From 'Noah' to 'Son of God,' 2014 Is Jam-Packed With Bible-Based Movies

Son of God One Sheet- P 2014

Ridley Scott's "Exodus" also is among those hitting theaters this year.

A version of this story first appeared in the Feb. 21 issue of The Hollywood Reporter magazine.

Exactly a month before Noah and his ark arrive, another Bible-based movie is hitting the big screen, and this one already has earned the stamp of approval from religious leaders.

Son of God (Feb. 28, Fox) features a mix of new and used footage from History's hit miniseries The Bible -- which averaged 11.4 million viewers during its five-week run and became the top-selling miniseries on DVD of all time -- to tell the story of Jesus Christ. Husband-and-wife producers Mark Burnett and Roma Downey involved key Christian figures in the production, including evangelical pastor Rick Warren and Rev. Sam Rodriguez, president of the Hispanic Evangelical Alliance.

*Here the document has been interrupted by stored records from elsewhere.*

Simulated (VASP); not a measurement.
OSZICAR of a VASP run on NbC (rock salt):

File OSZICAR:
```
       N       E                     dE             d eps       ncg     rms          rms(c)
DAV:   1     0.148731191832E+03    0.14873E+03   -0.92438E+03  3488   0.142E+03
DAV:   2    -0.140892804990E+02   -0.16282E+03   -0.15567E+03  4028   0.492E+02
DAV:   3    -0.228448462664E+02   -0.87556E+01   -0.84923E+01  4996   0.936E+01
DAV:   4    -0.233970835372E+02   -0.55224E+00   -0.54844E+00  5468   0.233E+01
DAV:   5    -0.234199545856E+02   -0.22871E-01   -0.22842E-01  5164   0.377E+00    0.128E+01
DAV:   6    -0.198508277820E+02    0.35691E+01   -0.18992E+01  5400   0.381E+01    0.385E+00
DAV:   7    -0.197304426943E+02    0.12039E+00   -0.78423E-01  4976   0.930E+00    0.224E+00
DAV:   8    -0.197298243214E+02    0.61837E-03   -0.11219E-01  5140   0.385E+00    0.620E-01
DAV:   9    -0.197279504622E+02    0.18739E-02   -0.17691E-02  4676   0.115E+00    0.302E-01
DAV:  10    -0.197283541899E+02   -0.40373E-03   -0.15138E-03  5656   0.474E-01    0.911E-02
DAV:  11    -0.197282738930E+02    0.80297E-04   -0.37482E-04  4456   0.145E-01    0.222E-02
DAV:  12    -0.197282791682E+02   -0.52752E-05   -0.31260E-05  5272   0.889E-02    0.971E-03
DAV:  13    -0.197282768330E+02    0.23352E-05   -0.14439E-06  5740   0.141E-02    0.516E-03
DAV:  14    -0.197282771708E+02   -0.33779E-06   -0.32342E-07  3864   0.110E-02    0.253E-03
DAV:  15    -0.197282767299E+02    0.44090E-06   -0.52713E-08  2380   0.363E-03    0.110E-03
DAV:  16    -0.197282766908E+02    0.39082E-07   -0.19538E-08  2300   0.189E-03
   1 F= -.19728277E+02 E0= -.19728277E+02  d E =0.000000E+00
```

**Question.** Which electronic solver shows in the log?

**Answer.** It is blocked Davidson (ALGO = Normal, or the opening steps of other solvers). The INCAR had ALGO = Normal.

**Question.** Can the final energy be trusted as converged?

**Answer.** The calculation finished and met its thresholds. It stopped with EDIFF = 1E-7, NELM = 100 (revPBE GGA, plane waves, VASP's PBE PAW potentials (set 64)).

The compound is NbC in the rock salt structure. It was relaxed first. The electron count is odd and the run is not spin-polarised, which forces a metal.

STORY: Rough Seas on 'Noah, 'Darren Aronofsky Opens Up on the Biblical Battle to Woo Christians

"We took this very seriously, so we involved all of these advisers from the very, very beginning," says Burnett of the film, which stars Diogo Morgado as Christ. Son of God already is being added to the curriculums of at least three Christian and Catholic programs in the U.S. And Burnett, the reality TV mogul behind Survivor and The Apprentice, appeared with Downey at the National Prayer Breakfast in Washington, D.C., on Feb. 6 to preview 30 minutes of footage and pass out posters.

Fox has another Bible-based movie coming Dec. 12. Exodus, directed by Ridley Scott and starring Christian Bale as Moses, follows the Israelites' journey out of Egypt. Details are scarce on the Chernin Entertainment and Scott Free Productions-produced project, but sources tell THR that Scott, an avowed agnostic, has chosen an unconventional depiction of God in the film. If so, it faces the same challenge in wooing religious audiences as Noah does.

"From what we know of the film, the creative decisions made will be satisfying to Aronofsky fans," says Mark Joseph, who has marketed faith-based movies. "The open question is whether they'll be satisfying to fans of Noah and the Bible."